Soaring costs of production for all commodities mean Martin Howlett is facing some difficult decisions at Deer Park Farm. Olivia Cooper reports
Harvest is under way, but with input costs continuing to rise, Martin Howlett is less than optimistic about the future for cereal production at Deer Park Farm.
“We want to continue to be as self-sufficient as possible,” he says. “But with the extra variable costs, we need to have a 5t/ha (2t/acre) crop to break even, with barley at £120/t.” Mr Howlett’s barley usually averages 5.5t/ha (2.25t/acre), so there is not much margin for error.
However, harvest is looking good so far, even if it has been interrupted by rain. The 4ha (10 acres) of Sequel winter barley cut, using Mr Howlett’s 1970 Claas combine, averaged 6.2t/ha (2.5t/acre). “That is 10% up on previous years,” he says.

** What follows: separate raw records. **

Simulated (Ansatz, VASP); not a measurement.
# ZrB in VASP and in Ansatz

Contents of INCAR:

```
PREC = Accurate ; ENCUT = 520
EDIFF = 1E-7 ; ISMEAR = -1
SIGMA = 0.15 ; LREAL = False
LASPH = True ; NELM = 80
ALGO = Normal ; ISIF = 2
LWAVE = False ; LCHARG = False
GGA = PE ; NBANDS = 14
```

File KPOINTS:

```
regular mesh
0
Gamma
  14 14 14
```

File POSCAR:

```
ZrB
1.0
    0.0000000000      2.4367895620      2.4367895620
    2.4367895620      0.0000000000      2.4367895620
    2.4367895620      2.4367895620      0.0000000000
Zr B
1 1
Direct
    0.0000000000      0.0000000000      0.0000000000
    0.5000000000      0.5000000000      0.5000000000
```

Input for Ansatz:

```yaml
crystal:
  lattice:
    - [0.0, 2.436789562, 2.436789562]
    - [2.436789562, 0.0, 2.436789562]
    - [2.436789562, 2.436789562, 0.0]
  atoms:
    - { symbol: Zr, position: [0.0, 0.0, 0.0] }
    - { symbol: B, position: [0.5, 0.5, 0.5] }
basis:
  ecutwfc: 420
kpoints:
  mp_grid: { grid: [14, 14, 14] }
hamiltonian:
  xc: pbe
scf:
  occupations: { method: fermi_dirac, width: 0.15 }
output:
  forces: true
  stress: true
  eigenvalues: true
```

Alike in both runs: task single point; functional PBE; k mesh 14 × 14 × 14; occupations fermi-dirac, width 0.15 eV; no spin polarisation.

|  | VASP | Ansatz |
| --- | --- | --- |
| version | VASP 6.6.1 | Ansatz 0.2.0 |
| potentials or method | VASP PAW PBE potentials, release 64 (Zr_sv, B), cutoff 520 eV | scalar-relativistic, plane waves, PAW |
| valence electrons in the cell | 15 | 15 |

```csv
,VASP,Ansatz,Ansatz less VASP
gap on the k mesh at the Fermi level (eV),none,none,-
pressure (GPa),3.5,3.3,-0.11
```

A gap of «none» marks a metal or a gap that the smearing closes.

Harvest is off to a good start, but Martin Howlett has concerns over the long-term future for cereal production
It also came in dry, at 14.4% moisture – an advantage with the lack of any drying equipment at the farm. The straw yield was also good, at 2.5t/ha (1t/acre). “At £72/t delivered – which is what we’ve bought extra straw in at – that is worth at least half a tonne of grain,” says Mr Howlett.
Although more than £25/t dearer than last year, he has already booked 45t of straw to see the cattle through the winter. “We fear prices will go up more – if the rain continues growers will struggle with quality. Also, with the price of fertiliser, more arable producers are chopping straw to make the most of its residual value.”
Despite rain over the past week, Mr Howlett is happy with harvest progress. “We’re not too far behind yet.” He still has 9.7ha (24 acres) of Saffron winter barley, 2.4ha (6 acres) of Mascani winter oats and 2.4ha (6 acres) of Fuego spring beans to cut. That will be followed by Belouga and Leeds maize and 12 maize trial plots.
“Everything is looking good. The longer-term worry is whether the quality will be affected if the rain continues, and whether grass weeds will proliferate and increase the crops’ moisture content.”
Mr Howlett is not convinced by the economics of cereal production in the long term. “Our costs of growing winter barley this year were £482/ha (£195/acre) – and we bought our fertiliser early. With the increase in fertiliser prices and other costs I’m not sure it still stacks up.”
On top of that, his preferred varieties are becoming difficult to source, as are some sprays best-suited to the Cornish climate. The proposed EU ban on sprays will compound this problem, he says. “It is going to be serious if it goes ahead – it is vitally important that we fight the EU’s plans.”
However, for the coming season he plans to stick to his policy of self-sufficiency, and will save as much of his own seed as possible to keep costs down. He has also bought his specialist PK fertiliser from Mole Valley Forage Services, taking delivery of 40t at £340-400/t.
“I bought that in May – we’ve never been tempted to buy so far forward before, as it’s a big commitment at a time of year with lower sales. However, it has already produced a saving of £2000 as prices have risen.”
All the arable fields will be soil sampled this autumn to work out their requirements for the coming season, which should avoid fertiliser wastage and target any specific deficiencies.
Meanwhile, Mr Howlett has almost reached his target of selling half of his lambs before weaning, with the latest batch making 260p/kg deadweight. “That is more than a £1/kg drop in just eight weeks, from the first draw to the last,” he says. “It seems bizarre that our processor retailers are playing games of crashing the price beyond seasonality, just when we need the confidence to commit to producing for next season.”
At current prices, the 40% increase in costs of production means both the lamb and beef enterprises are worse off than a year ago, he adds. “We need a commitment from the retailers. They gave that at the start of the year, but look how short-lived that has proven to be.”